PayPal is being investigated by Germany’s competition regulator, the Federal Cartel Office, over alleged unfair business practices. including additional charges and a requirement that merchants don’t offer goods or services at a lower price to customers opting for a cheaper payment processing company.
The watchdog says the action is in response to concerns raised over the strict terms and conditions placed on merchants wishing to use PayPal as a payment processor. It alleges that the company may have obstructed competition by restricting merchant choices.
Head of the Cartel Office, Andreas Mundt, said in a statement that it will investigate “what extent online retailers are dependent on offering PayPal as a payment method“. This will allow it to determine how big of an issue the requirement to sell at the same price actually presents in terms of competition regulation.
“If businesses are prevented from taking into account the costs of payment methods, new payment methods can fair worse in price and quality competition or not even get into the market,” said Mundt.
In addition to concerns over PayPal limiting choice when it comes to price related to payment processing, the regulator is also investigating other aspects of PayPal’s terms and conditions. This includes a rule that businesses are not allowed to make alternative payment methods more convenient than PayPal, which Mundt says “could restrict competition and constitute a violation of the prohibition of abuse”.
PayPal is the most popular method of making payments online in Germany, favoured by 57% of those who answered an online payments survey carried out by the Institute for Banking Innovation at the University of Regensburg in 2020.
PayPal and the Digital Markets Act
PayPal hasn’t commented on the investigation which comes after the Cartel Office was given more power by the 2021 German antitrust law. It allows it to identify and prohibit any anti-competitive activities if the company involved has a dominant market position. It already has action pending against Amazon, Apple, Facebook and Google, and plans to further extend its probes into Amazon in relation to third-party sellers.
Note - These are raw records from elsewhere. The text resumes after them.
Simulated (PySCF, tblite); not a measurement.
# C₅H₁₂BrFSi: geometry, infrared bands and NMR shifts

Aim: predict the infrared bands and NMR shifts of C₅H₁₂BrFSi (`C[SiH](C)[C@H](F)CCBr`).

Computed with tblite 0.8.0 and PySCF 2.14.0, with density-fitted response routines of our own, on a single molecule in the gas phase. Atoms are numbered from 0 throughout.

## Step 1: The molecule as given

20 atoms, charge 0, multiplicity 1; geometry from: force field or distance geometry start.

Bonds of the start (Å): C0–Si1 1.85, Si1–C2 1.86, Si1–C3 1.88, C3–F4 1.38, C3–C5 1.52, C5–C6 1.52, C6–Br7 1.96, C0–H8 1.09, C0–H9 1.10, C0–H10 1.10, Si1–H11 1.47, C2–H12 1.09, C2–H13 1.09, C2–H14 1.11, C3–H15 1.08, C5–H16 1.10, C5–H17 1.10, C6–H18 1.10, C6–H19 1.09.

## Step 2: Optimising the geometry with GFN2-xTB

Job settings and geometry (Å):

Big Tech companies dominant in their space could face further investigations later this year after the new EU Digital Markets Act comes into force in May as it allows regulators to impose stricter anti-monopolistic rules on dominant companies.
The Act is expected to force tech giants including Google, Meta, Apple and Amazon to change how they integrate their digital services and handle customer data.
“Large gatekeeper platforms have prevented businesses and consumers from the benefits of competitive digital markets,” said competition commissioner Margrethe Vestager. “The gatekeepers will now have to comply with a well-defined set of obligations and prohibitions. This regulation, together with strong competition law enforcement, will bring fairer conditions to consumers and businesses for many digital services across the EU.”
The UK government is also working on giving its own Digital Markets Unit more power in the future, allowing it to tackle the dominance of Big Tech companies in a similar way to the Digital Markets Act in Europe.